93. Dennis Bailey - October 7, 2008

#92: ” The best part about the Doctor is his agelessness. The physical age of the actor is irrelevant if he can pull that off.”

Not to the expanded audience that has embraced “Doctor Who” in the 21st century as a result of Davies’ recreation of it. The youth of the main characters is pretty central to pushing its success beyond the music hall appeal of the old version

94. Jamie - October 7, 2008

#88, Dennis,

I would disagree. Although a younger Doctor might be good at pulling in a lot of younger viewers, and that’s probably what the BBC will stick with to play it safe; I do not agree that a young Doctor is what new Doctor Who is all about.

The last 3 Doctors just happen to have been young, but I don’t think that’s what makes the show what it is. As #92 said, the Doctor has an ageless quality and could be played by a man of any age, and I’m sure most fans (and writers of the show) would agree.

95. classictrek - October 8, 2008

As a Brit im glad to see Dr Who back, bigger than ever. The show is a British institution. My own favourite Dr was Jon Pertwee from the early 1970’s. I havnt quite grasped the fuss of the new series with tennant etc but im just glad its back. Now millions of little Britons will have the same experience i did growing up, hiding behind the sofa because of those Daleks!!

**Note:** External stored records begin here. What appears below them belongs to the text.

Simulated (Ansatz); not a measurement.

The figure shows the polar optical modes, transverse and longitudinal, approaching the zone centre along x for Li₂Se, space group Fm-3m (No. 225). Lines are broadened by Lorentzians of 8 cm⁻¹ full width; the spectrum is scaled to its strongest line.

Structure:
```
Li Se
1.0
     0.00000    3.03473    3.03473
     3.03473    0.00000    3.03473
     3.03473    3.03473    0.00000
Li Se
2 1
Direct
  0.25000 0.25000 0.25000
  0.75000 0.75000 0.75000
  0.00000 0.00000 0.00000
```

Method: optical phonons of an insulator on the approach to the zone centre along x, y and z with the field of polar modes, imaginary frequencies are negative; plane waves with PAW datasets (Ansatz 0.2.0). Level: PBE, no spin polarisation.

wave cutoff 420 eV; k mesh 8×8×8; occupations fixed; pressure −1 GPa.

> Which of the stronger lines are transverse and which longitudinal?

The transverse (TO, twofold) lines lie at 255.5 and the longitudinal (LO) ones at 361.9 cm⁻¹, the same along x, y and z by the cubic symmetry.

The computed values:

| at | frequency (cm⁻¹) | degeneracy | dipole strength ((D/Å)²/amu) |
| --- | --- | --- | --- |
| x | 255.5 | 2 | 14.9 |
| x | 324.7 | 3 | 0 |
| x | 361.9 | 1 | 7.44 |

It would be good for Stewart to appear in the show as a villian. I couldnt see him as the Doctor now – although that would be interesting.

United Kingdom

96. Dennis Bailey - October 8, 2008

#94:”…a younger Doctor might be good at pulling in a lot of younger viewers, and that’s probably what the BBC will stick with to play it safe”


“The last 3 Doctors just happen to have been young…”

They don’t “just happen” to have been young. Those were deliberate casting choices, to make the central character on the show more broadly attractive and – sorry – marketable to a wider audience in the U.S. as well as the U.K.

97. The Underpants Monster - October 9, 2008

Eccleston was in his forties, but when I watched him I didn’t see a fortysomething actor; I saw a 900-year-old character.

The show HAS the young audience now, and I think they’d be content with an actor of any age who could pull off the same vibrancy and vitality. If they’re worried about it, they can make sure to pair him with younger companions.

98. The Underpants Monster - October 9, 2008

Also, the audience for Dr. Who has ALWAYS been young. I think the smaller audiences of the past were more due to things like super-low production values, lack of promotion by the network, spotty-to-poor distribution in secondary markets, and public attitudes toward TV scifi in general that they were to the age of the lead actor. None of those things are factors anymore. It’s a slick, well-funded show with high production values, promoted like crazy, and well-marketed worldwide and on the Internet. And right now demand for quality sci-fi TV is outstripping supply.

99. Jon - October 10, 2008

Dr Who is a kids show. People need to get over themselves.

100. heroesSTfan - October 19, 2008


The eleventh Doctor has been cast. Tennant will stick around for the specials of 2009 and Series 5 of 2010, but for Series 6 in 2011 we get Doctor #11 . . . Paterson Joseph. Paterson was Roderick in Doctor Who (2005) 01×12: Bad Wolf. He was the man who played Weakest Link against Rose.

I completely agree on Empty Child/Doctor Dances. That was some of the best television I have ever seen (and will ever see).